Disclosure ‘ENERGY’ – Review

12 Sep

It’s a pretty crummy time to put out house music. It goes without saying that clubs and festivals are out of bounds and the hightsteet fashion stores and shopping malls that play this stuff to indiscriminate consumers are also pretty short on footfall. If anyone can weather the storm then it’s surely Disclosure, a duo who have transcended those environments better than any other dance act (with the possible exception of Calvin Harris) over the last decade. Shunned by the bass community that initially celebrated them, Disclosure instead became chart-bothering, advert soundtracking, Sam Smith collaborating mainstays back in 2012/13.
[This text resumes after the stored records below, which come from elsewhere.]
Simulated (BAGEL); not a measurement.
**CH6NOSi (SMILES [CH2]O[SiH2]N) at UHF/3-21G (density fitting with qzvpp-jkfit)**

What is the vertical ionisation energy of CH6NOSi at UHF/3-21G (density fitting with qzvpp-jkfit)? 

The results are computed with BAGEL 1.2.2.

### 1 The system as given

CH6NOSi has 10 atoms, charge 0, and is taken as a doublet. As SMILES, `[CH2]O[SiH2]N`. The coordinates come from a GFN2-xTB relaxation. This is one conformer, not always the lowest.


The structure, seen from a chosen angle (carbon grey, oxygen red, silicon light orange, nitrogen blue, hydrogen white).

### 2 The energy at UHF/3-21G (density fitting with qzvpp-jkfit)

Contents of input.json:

It’s been five years since Disclosure’s underwhelming sophomore album ‘Carcel’ blunted some of the popularity they had accumulated. As its title would suggest, ‘ENERGY’ attempts to regain their early momentum by grooving away from the more muted, r&b tones of ‘Carcel’ towards a far brighter, beat heavy sound. And they’ve succeeded in making an enjoyable, low stakes dance-pop record –  one that is ultimately as hard to dislike as it is to adore.

Their list of collaborators feels almost comically random, particularly in comparison to ‘Settle’ where the guests were a perfectly curated cluster of rising UK vocalists. Here, a mixture of faded mainstream stars (Kelis, Common) of the moment rappers (Channel Tres, Mick Jenkins, Amine, Slowthai) and obscure international acts (Fatoumata Diawara, Blick Bassy) combine and clash with  varying degrees of success. Some make the most of their moment – Channel Tres is brilliant, Mick Jenkin’s soulful performance stands out – while some fizzle from the mind almost instantly. Common provides some utterly faceless verses to the album’s forgettable closer ‘Reverie’ while Khalani and Syd’s contribution, ‘Birthday’, is disappointingly short of originality.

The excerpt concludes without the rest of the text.